This issue just came up again recently, when we realized that we - while we wanted to get all this sorted for 0.7.0 - don't really have consensus about pure and sorted this out for the upcoming 0.8.0 release :-). The plan now is to discuss this further and finally come to some consensus for 0.9.0.

While I think the two ways to think of pure have been described well already, let me offer another perspective on that that came to my mind:

I think that intuitively there is a difference between external pure and internal pure, so there is no wonder, that there is disagreement about what a general public pure is supposed to be :-).
As an example msg.data came up recently. In an external function msg.data can effectively be considered the same as a function argument, so - thinking of pure as "a function only depends on inputs" - msg.data should be allowed in external pure functions.
Also, it does not make sense to think about "compile-time constantness" in external pure functions - e.g. I can never use the result of a call to an external function as static array size, function f() external pure returns(uint) {...} function g() public { uint[this.f()] x; }.

However, internal pure functions are different. For those msg.data is not effectively the same as the function arguments, but rather "additional state". I can call the same internal pure function with the same arguments, expecting the same results, while having different contents in msg.data in the background.
Also, now for internal pure functions I would say "only depends on its inputs" effectively means it is "compile-time constant". So for internal pure functions, I would in fact expect to be able to use them in the size of statically sized arrays.

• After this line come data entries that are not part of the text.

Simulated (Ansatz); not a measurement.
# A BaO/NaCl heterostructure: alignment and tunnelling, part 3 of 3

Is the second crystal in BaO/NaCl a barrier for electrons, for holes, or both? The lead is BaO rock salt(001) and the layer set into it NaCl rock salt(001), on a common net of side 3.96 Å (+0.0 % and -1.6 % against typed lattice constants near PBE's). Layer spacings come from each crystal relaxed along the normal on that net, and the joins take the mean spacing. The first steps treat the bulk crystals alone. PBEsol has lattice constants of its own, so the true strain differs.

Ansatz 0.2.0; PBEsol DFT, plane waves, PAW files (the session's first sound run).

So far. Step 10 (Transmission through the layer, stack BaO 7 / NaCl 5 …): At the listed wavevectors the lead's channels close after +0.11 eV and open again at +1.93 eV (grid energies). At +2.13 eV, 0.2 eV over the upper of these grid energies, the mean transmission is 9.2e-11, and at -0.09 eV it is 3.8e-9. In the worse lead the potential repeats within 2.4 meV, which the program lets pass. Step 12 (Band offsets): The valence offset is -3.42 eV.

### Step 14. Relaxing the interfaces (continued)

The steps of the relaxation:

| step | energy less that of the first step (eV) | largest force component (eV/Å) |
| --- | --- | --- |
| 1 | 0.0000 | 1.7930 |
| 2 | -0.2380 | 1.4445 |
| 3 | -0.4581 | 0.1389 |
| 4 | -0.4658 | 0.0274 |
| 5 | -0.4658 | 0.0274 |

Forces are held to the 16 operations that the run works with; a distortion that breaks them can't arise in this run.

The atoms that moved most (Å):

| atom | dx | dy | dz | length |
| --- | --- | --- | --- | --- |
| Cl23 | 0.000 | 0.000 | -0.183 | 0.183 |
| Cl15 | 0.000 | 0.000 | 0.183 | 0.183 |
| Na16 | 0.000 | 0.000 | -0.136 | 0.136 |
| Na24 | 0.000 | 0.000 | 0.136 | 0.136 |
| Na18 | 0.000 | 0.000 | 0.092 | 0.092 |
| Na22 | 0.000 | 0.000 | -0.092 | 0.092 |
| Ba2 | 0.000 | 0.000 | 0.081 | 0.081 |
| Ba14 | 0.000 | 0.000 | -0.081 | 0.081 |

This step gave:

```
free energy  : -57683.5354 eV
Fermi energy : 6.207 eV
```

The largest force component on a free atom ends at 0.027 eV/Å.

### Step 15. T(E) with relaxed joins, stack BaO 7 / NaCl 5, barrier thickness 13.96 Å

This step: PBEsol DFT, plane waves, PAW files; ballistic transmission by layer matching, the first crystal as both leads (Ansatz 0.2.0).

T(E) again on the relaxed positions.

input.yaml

I'm definitely not saying that we should make the meaning of pure depend on visibility (especially since that would still not clarify what to do for public), but maybe this helps in the discussion. I actually - contrary to my earlier position - might be starting to lean towards going for what I just described as external pure (having internal pure just be "usable in external pure") and then have "compile-time constantness", which is quite a bit stricter, just be determined by the compiler via analysis (or there were suggestions to introduce something like constexpr for it, alternatively).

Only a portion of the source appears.